As I write this, I was immediately brought back to my recent time in Bangladesh. I have never seen such poverty in all my years, which includes service in East Africa and the Middle East. There are families who make their homes on the street.
As I walked each day, I saw a blind man with his 10- or 11-year-old daughter begging. Most of the time, the girl was so tired she just fell asleep in his arms. There we saw a blind man (with a young girl asleep on his lap) begging for help.
Another frequent sight I saw was of a 5- or 6-year-old girl who sat begging with her baby brother (about 8 or 9 months old) asleep in her arms. The girl had a tiny little skirt on with a bare chest while the baby was naked.
When I walked on the crosswalk in order to cross the road, I saw families who were claiming their space after a night on the street. I was told that they sleep there each night and also gather there when the rains come.
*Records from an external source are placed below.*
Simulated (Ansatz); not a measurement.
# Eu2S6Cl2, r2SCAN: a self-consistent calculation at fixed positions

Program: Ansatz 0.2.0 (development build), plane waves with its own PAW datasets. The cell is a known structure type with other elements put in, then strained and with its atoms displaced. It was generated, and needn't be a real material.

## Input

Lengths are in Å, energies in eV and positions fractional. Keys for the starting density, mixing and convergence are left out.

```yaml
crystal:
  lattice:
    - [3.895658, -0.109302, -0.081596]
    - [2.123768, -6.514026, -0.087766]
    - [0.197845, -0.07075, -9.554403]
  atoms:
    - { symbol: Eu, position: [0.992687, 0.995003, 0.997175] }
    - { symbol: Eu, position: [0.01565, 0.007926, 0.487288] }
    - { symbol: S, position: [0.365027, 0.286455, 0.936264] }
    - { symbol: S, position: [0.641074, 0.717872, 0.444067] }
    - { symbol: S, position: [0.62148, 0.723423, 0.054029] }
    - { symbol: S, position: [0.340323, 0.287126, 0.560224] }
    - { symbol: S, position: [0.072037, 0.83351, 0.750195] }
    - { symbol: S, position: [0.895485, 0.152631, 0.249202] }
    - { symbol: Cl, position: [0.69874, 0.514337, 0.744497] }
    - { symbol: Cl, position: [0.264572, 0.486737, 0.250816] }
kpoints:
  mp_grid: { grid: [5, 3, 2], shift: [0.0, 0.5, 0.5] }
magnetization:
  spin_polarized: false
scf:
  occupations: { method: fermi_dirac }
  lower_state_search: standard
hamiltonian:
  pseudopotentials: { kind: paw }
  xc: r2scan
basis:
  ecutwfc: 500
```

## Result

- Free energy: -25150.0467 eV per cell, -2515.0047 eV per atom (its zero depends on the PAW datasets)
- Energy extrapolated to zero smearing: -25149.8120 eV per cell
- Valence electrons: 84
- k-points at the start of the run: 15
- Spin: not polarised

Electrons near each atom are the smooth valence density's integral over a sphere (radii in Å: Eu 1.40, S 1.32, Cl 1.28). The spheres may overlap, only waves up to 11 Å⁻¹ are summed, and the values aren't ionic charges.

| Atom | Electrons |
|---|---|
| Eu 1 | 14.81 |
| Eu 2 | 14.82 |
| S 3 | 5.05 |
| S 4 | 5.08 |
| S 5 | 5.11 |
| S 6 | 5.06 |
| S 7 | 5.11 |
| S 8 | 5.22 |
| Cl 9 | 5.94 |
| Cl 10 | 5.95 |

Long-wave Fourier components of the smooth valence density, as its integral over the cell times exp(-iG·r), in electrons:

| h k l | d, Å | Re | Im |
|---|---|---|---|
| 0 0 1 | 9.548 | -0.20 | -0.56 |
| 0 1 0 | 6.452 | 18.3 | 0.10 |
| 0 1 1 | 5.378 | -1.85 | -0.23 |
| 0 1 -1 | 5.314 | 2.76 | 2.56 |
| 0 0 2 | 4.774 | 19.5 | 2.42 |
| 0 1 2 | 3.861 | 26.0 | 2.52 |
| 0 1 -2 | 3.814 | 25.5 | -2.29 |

In the face of this poverty, Maryknoll Sisters Miriam Frances Perlewitz and Claudette La Verdiere are doing their best to educate as many Bangladeshi students as possible. Sister Miriam Frances began an English Medium School and is now in the process of training young graduates of the school to take over the administration and teaching in the school. The children in the school are being trained to think critically, using values taught in their classes, as they continue on their journeys through life. Hopefully, these will be the leaders of Bangladesh sometime in the future and the values instilled in them in their education at the Bacha School will produce leaders who will help in the development of the country.
Sister Claudette is also teaching at the seminary in Dhaka. She is helping to train leaders for the church of Bangladesh.
This experience in Bangladesh taught me much about resilience in the face of the difficulties that life gives us. They smiled, put on their best sari’s, and looked magnificent as they strolled along the crowded sidewalks. Is grace something that comes in the soul, so that nothing can take that grace from us?